Abbreviated function literals

eernstg commented 5 years ago

This is a proposal to add support for abbreviated function literals to Dart.

It is based on discussions about anonymous methods, and may be used in combination with a pipe operator to achieve expressions of a similar form as an anonymous method. A similar mechanism exists in Kotlin.

[Edit April 24, 2019: Spelled out the design choice of naming the implicit parameter this. May 13th: Removed parts about the name this and introduced use of context type; see this comment for more details.]

Overview

Function literals are used frequently in Dart, and many of them declare exactly zero or one required parameter, and no optional parameters. The declaration of such a parameter can be omitted if a standard name is chosen for it, and if a suitable parameter type can be obtained from type inference.

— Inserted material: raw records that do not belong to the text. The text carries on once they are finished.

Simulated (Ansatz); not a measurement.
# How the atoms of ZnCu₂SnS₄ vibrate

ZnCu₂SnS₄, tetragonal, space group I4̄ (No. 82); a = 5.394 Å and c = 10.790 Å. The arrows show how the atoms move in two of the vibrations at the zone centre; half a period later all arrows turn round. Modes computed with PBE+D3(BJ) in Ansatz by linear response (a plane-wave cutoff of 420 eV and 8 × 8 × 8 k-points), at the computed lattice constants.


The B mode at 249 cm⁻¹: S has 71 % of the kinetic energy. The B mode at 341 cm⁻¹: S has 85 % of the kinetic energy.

Syntactically, a block function literal with no parameters already has the form () { ... }, so we cannot just omit the parameter declaration in order to obtain an abbreviated declaration. A plain <block> could be used (that is { ... } containing statements). This creates some parsing ambiguities, but they are not hard to resolve (as specified below).

It is already a compile-time error to have an expression statement starting with {, so there is no ambiguity for a block in a sequence of statements: That is just a regular block, that is, some more statements in a nested static scope.

For function literals of the form (someName) => e, we can use the abbreviation => e, provided that someName is the name which is used for a parameter which is declared implicitly. In this case there are no syntactic conflicts. Similarly, we can abbreviate () => e to => e. With both abbreviations we need to disambiguate the form with zero parameters and the one with one parameter, but we can do this in a way which is already used in many situations in Dart: Based on the context type.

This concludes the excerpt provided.